Shout All The More

“Many rebuked him and told him to be quiet, but he shouted all the more, ‘Son of David, have mercy on me!’” (Mark 10:48)

This verse is from the story of Jesus healing a blind beggar, a story in which some of my favourite verses are found. The story begins with a blind man named Bartimaeus sitting on the side of the road begging. He was blind, poor and literally sitting in dirt. He had every reason to shake his fist at God, speaking anger and frustration over his situation. But Bartimeaus doesn't. He sits at the side of the road, the best place to not only get help but also to encounter an intercessor. He positioned himself in the best place to receive blessing. That in itself challenges me, and we are only just beginning!

As soon as Bartimaeus hears that Jesus was walking by he begins to shout, “Jesus, Son of David, have mercy on me!” (Mark 10:47). He did not wait until an opportune time, nor for Jesus to initiate the conversation. He knew Jesus was in earshot so he made a scene.

Imagine having that much faith, to continue to call out, not even being able to see if he has heard you. We have all been in places where we can’t see where God is working. It's a natural part of walking in faith. What we can learn from Bartimaeus is that no callout to God goes unnoticed, especially when we are active and purposeful in our position.

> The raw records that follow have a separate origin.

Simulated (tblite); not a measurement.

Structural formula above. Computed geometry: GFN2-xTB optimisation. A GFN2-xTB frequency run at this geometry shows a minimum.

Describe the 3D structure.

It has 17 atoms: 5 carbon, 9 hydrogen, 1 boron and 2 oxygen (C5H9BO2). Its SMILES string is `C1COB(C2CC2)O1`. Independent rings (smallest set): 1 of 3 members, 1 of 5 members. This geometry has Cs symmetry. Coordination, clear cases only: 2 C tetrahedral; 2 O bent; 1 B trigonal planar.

After being told to quieten down by the disciples, he again demonstrates such perseverance. It says, ‘He shouted all the more’. When we are calling out to God and we feel like the enemy is telling us to quieten down, how often do we give up? Bartimaeus knew that Jesus was his saviour so he just shouted louder. No voice of opposition could persuade him to stop. If we know Jesus is not only willing, but also eager to answer our prayers, why do we let lies hinder us from even trying to reach out?

And then we read, ‘Jesus stopped’. When we call out, He hears and draws close to us. Jesus will stop to attend to you; it is what He does. He wants nothing more than to raise you out of the dirt, open your eyes and lead you forward, just like He did for Bartimaeus.

Next he’s told, “Cheer up, on your feet, he’s calling you”. Bartimaeus has been heard and now is being called into a personal dialogue with Jesus. When we pray, we then have to decide to get up and step into the answer that Jesus has for us.

Sometimes sitting in the dirt feels familiar and comfortable, so much so that it seems scary to leave. It would have been so easy for Bartimaeus to be overcome with the fear of change. To want to stay in the predictable, yet painful existence. How often do we choose to dwell in the darkness because the light seems too unknown and uncomfortable? Bartimaeus chose the light and found a way into the healing arms of Jesus.

We can learn so much from this short story (and I could go on for ages!).
Instead I leave you with some challenges:

- How have you positioned yourself? Are you on the side of the road, actively seeking Jesus?

- Are you shouting all the louder when the opposition appears? Or do you stop, and sit quietly?

- Are you getting up when He answers? Are you throwing yourself into healing, or withdrawing because you are scared?